Thanks to everyone there - and to the organizers of the conference, Caitlin Fisher and Maureen Engel, and their amazing team, who did a fantastic job for us. 

Special thanks to Hexagram | CIAM for providing funding through a Hexagram | CIAM internationalization grant to assist me in attending HASTAC2013. And, as always, thanks to the Social Sciences and Humanities Research Council for funding through the Vanier Canada Graduate Scholarship program for multi-year support.

                                                                   

 

Fiona Barnett asked us scholars to post our talks and slide shows. My talk is below and these are my slides. If you want the full experience, just imagine the images rolling by more-or-less at 4-second intervals to support and illustrate the text. 

 

Seeking Shelter – Mobilizing Creative And Archival Practices To Build A House Of Theory

I’m interested in the relationship between art and media production and dissemination and in the meaning and potential of creative citizenship: the work of artists and creative producers in daily life and professional engagements. My focus is on production practices and creativity in cultural media production: where arts and broadcasting intersect. More specifically, my doctoral research is an in-depth, highly reflexive study of the long-running television and internet program, CBC ArtSpots [1997-2008], for which I was founder and executive producer.

What can an investigation of such an extended intervention in public broadcasting indicate about the modes, flows and networks of creativity in relation to media production practices and the media landscape in Canada? By using ArtSpots as the key case study, insights can be generated about a sustained artistic involvement in the public broadcasting and digital media system.

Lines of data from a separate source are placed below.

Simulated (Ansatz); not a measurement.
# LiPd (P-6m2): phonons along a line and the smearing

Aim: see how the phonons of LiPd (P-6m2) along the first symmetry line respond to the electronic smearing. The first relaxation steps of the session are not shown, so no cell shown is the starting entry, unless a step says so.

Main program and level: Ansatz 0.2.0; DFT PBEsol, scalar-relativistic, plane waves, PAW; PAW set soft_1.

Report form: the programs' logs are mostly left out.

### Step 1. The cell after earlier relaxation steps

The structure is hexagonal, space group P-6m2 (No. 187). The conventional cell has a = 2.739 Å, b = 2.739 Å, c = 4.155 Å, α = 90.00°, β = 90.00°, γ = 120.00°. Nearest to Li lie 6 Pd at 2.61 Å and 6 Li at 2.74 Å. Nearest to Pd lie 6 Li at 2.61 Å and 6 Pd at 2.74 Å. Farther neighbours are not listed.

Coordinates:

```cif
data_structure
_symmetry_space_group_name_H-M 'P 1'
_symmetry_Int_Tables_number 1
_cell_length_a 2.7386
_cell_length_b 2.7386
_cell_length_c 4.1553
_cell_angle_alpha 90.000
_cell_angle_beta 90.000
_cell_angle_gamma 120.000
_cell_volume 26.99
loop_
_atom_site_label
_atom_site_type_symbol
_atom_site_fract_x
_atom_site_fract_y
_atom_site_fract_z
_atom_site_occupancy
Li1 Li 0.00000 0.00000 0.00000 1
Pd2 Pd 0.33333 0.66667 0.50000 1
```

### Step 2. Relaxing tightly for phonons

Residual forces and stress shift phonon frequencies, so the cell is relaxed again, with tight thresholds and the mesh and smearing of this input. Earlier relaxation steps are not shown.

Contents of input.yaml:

Through a research-creation dissertation project, I mobilize useful convergences in Canadian cultural and communications theory, including digital humanities and recent visual arts and broadcast practices and policy, to help frame how media and artistic content is created and disseminated. My “house of theory” enables the examination of everyday creative actions by individual and collective creators.

A deeply reflexive and generative set of investigations is engaged through the process-oriented approach demanded by research-creation. Key participants in the original ArtSpots project are re-involved through recorded interviews and discussion groups. Together, we probe the legacy of ArtSpots on shifts in production and broadcasting practices of the time, including emerging digital media spaces. This allows me to scrutinize my own position as the original founder and executive producer – and as a researcher-maker – while opening up the rich bodies of expertise made accessible by generous networks of creative colleagues.

Research-creation underlines my own commitments to knowledge production in the digital humanities through a feminist media studies and visual culture stance. In particular, I make new media projects that interrogate and re-present art in relation to public broadcasting. In doing so, I acknowledge the influence of popular culture, the promise of digital humanities as a scholarly endeavour, and the articulation of lived experience. My feminist stance refines understandings of empowerment strategies in media production and broadcasting, sharing a more general commitment to the ways in which political and cultural economy approaches can delineate systemic limits, opportunities and flows of power. For example, I examine ways in which networked resources and experiences make space for specific individuals and groups, in part through interventions by those individuals and groups in at least two temporalities: then (1997-2008) and now (2012-13).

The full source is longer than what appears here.